For years, progressives in Surrey have been advocating for a ward system in which councillors would be elected in neighbourhood constituencies.
This system is in place in most Canadian cities outside B.C.
And some of the strongest proponents have been in the South Asian community, including Indo-Canadian Voice editor Rattan Mall and mayoral candidate Vikram Bajwa.
But it's taken an ardent right winger, former three-term mayor Doug McCallum, to spark a serious conversation about a ward system among all the mayoral candidates.
This week, McCallum told the Georgia Straight that he wanted to see Surrey's eight councillors elected in four two-member wards.
McCallum, who's trying to make a political comeback as a mayoral candidate, said that the mayor should still be elected at-large by all voters in Surrey.
Today, I noticed that Kevin Diakiw of the Surrey North Delta Leader has an article quoting McCallum's rival in the mayoral race, Linda Hepner.
She's now promising a referendum in 2018, even though "she isn't a big fan of wards".
Coun. Barinder Rasode is expected to enter the mayoral race. She told Diakiw that she prefers a hybrid system in which some councillors are elected in wards and others are elected on a citywide basis.
On several occasions in the past, I've written articles about how the at-large system discriminates against candidates with South Asian surnames.
The most extensive analysis was in a 2004 Georgia Straight cover story called "Shred the system". It demonstrated that up until that time, candidates of South Asian descent almost always trailed non–South Asians on the same slates.
One of the follow-ups was a blog post after the 2008 civic elections entitled "Racism is alive and well in Vancouver municipal politics."
It was written after candidates with South Asian surnames once again ranked far behind other candidates on their slates.
In those days, I believed that the courts would have struck down the at-large system because it likely violated equality provisions in section 15 of the Canadian Charter of Rights and Freedoms.
In the 2011 election, however, there appeared to be less discrimination against candidates with South Asian surnames.
Perhaps it's a sign that the region's voters are growing up.
Niki Sharma became the first woman of South Asian descent to be elected in Vancouver when she came fourth in the race for seven positions on park board.
In Surrey, Tom Gill came sixth and Barinder Rasode came eighth on the Surrey First slate for eight council seats in 2011. It wasn't a stellar performance, but things weren't nearly as bleak for the community as in previous elections.
Among the rival Surrey Civic Coalition candidates in 2011, the only one of South Asian descent, Rina Gill, had the second-highest vote total on the five-member council slate.
The last provincial election demonstrated that when white candidates were pitted against candidates of South Asian decent for the two major parties, the white candidate almost always did better.

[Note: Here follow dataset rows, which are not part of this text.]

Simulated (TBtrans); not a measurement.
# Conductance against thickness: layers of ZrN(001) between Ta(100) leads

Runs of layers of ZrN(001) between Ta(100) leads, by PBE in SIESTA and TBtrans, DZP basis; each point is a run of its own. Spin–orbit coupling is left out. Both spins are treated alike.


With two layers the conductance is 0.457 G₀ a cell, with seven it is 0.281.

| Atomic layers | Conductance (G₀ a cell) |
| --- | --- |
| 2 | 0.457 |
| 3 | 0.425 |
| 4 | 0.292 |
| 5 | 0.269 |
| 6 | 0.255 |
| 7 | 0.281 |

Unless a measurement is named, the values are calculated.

This was on display in Surrey where B.C. Liberal Peter Fassbender defeated the NDP's Jagrup Brar, and where B.C. Liberal Marvin Hunt defeated the NDP's Amrik Mahil.
In fact, in 10 provincial races in which the B.C. Liberal candidate was white in 2013, the NDP candidate of Asian descent lost.
The only exception was in Burnaby-Lougheed, where Jane Shin narrowly edged a white candidate.
I've noticed that most political columnists and commentators in B.C. don't like to tread into this area because it's fraught with potential for a backlash from readers.
But after reading Rattan Mall's columns for many years and speaking to candidates who were victims of this discrimination, I can also tell that it's a legitimate concern within the South Asian community.
Thus it's not a surprise to me that wards have arisen as an issue in Surrey even as this topic is being ignored by mayors of the region's other large cities.